PerspecTIFF - Cinephilia and What it Teaches Us
In general the last thing you do when opening a film festival catalogue is look at the introductions by festival presidents and artistic directors – you jump to the meat, which are the films, and ignore the blather around it, which tends to be bland pronouncements on the magic of cinema in general, and the strengths of this year’s edition in particular. However, take a moment to read the brief paragraphs by Tudor Giurgiu and Mihai Chirilov. I’m in the privileged position of calling them both dear friends, so it may seem like I’m simply promoting the people close to me, but there really is more to it than that.
Tudor has his characteristic political message, even while saying he doesn’t have time to write the usual lines about how government policy, or the lack thereof, continues to hamper the cinema industry – for non-Romanians unaware of the situation, it’s vital you have at least a concise understanding of what’s going on (and feel free to waylay Tudor to get more details!). But I was most struck by his short paragraph about Mircea Daneliuc, a director largely forgotten by the outside world even though his films played in many major festivals. It’s not unusual of course: there are only so many films we can cram into our viewing sessions, and if you take a look at any list of Cannes competition titles, for example, you’re bound to find quite a few directors whose names have probably never registered in your mind. Tudor writes, “You will (maybe) discover some of the films that made me wonder, as a child, about what a director does on a film set. Films I fell in love with.” These straightforward lines connected with my own recent thoughts about when and how our cinephilia is kindled.
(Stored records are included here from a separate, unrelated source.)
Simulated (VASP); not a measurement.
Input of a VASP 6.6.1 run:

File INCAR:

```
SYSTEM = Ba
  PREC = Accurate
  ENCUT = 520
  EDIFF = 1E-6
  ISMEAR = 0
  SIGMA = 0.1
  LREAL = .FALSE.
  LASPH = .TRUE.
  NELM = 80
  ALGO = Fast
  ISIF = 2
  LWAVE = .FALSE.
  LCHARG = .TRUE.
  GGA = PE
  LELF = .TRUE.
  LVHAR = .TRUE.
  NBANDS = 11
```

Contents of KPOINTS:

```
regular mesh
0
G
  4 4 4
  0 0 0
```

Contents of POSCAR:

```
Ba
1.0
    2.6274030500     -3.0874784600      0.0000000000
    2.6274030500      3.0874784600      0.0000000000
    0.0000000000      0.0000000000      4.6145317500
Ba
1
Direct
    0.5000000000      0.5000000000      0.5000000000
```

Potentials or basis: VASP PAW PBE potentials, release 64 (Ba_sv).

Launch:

There was a lovely exhibition towards the end of last year at Istanbul’s Modern Art Museum about cinephilia in Turkey – it’s the first time I’ve seen a show on the subject, anywhere, and I began canvassing colleagues about when they got the bug. I’ve been concerned in recent years about how younger people get turned on by older films: with so many TV channels offering so much targeted programming, I know that children tend to stick with, say, the Disney Channel, rather than experience the more broad-based programming most of us were exposed to when there were far fewer choices of what to watch. As a kid I was watching b&w Tarzan films and Fred Astaire musicals as well as Scooby Doo and Wacky Races; I sent fan letters to a few movie stars, would wait backstage at Broadway shows to get autographs from the actors, and once, when I was about 17, stopped my bus and ran down the street because I saw Klaus Maria Brandauer walking down Madison Avenue, and wanted to get his signature.
I imagine most of us can recall moments when the pull of the screen made us want to connect with the artists who gave us so much pleasure. With maturity we (hopefully) exchange that starry-eyed worship with something more considered, yet the germ of being a fan is something I never want to lose, because it connects me back to why I fell in love with cinema in the first place. Balancing the intellectual with the emotional is the ultimate form of cinephilia, something so well reflected in TIFF’s programming, weaving together drama, comedy, horror, documentary…. It’s what feeds our hunger for film, and hopefully keeps our minds open to new experiences and discoveries. I imagine Daneliuc’s films taught Tudor to understand the power of images and the significance of looking: what it means when the camera guides our gaze. Such recognition heightens our senses and make us question what and how we process the world on screen as well as the world at our feet. At its best, cinephilia challenges us to confront our prejudices; as Mihai writes, “Cinema should be an opportunity for debate and a platform for freedom of expression, not a vehicle for obtuse propaganda and non-confrontational candy-coating.” The line could be TIFF’s statement of purpose, and should be a guiding force in how we channel our love of cinema.